Founded in 1810, The Royal Museum of Fine Arts Antwerp (KMSKA) is the largest art museum in Flanders, home to masterpieces from the 14th to the 20th centuries including Flemish Primitives and the Antwerp Baroque, on to an extensive collection of modern art from the likes of Rik Wouters, Henri de Braekeleer and René Magritte.
Following a momentous 11 year renovation, which saw the entirety of the museum closed to the public for the duration, the KMSKA reopened its doors in September of this year, and boy was it worth the wait. The historic building now boasts 40% more exhibition space, the KMSKAshop and coffee bar, as well as Madonna, a grand café by day and fine dining restaurant come evening.
Creating new white volumes in the heart of the museum, Netherlands-based architectural firm KAAN Architecten have essentially created two museums in one; visitors immediately faced with a choice of viewing the old masters or the modern iconoclasts.
The historic galleries house art created before 1880, whilst the white halls exhibit art created from that date, the two spaces separated by the Ensor wing, which houses the largest James Ensor collection in the world. That said, expect the unexpected, as a series of humbling large-scale works from Rubens suddenly give way to a Basquiat painting, and a priceless piece of art history from the 1300s crops up among abstracts from the 1960s. Elsewhere, ten sculptural interventions from artist and opera director, Christophe Coppens, can be found throughout the historic spaces; a rotating hand jutting from a gallery wall, or an undulating camel cum sofa, offering imaginative surprises to keep the youngsters and young-at-heart engaged.

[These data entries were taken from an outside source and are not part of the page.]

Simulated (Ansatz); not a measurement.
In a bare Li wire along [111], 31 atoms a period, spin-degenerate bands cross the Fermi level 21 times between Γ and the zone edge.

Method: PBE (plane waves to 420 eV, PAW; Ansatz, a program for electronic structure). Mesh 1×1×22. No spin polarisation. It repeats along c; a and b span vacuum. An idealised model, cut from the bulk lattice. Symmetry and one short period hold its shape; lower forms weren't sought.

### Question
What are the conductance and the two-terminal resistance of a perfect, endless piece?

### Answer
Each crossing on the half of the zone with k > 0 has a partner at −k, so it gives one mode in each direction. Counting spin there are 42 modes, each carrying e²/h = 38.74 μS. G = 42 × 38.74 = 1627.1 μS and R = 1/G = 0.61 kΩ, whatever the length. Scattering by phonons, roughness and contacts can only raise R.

With 8,400 pieces set over 21,000 square metres of iconic museum space, the KMSKA is a restoration that shows maximum respect for centuries-old architecture, whilst at the same time responding beautifully to the notions of a contemporary museum collection. Using technology, imaginative interventions, and clever curation, this Antwerp landmark manages to fuse old and new like never before. A truly inclusive and accessible art experience, with deep depths of detail for those who want to scratch further. A modern marvel born in the early 1800s.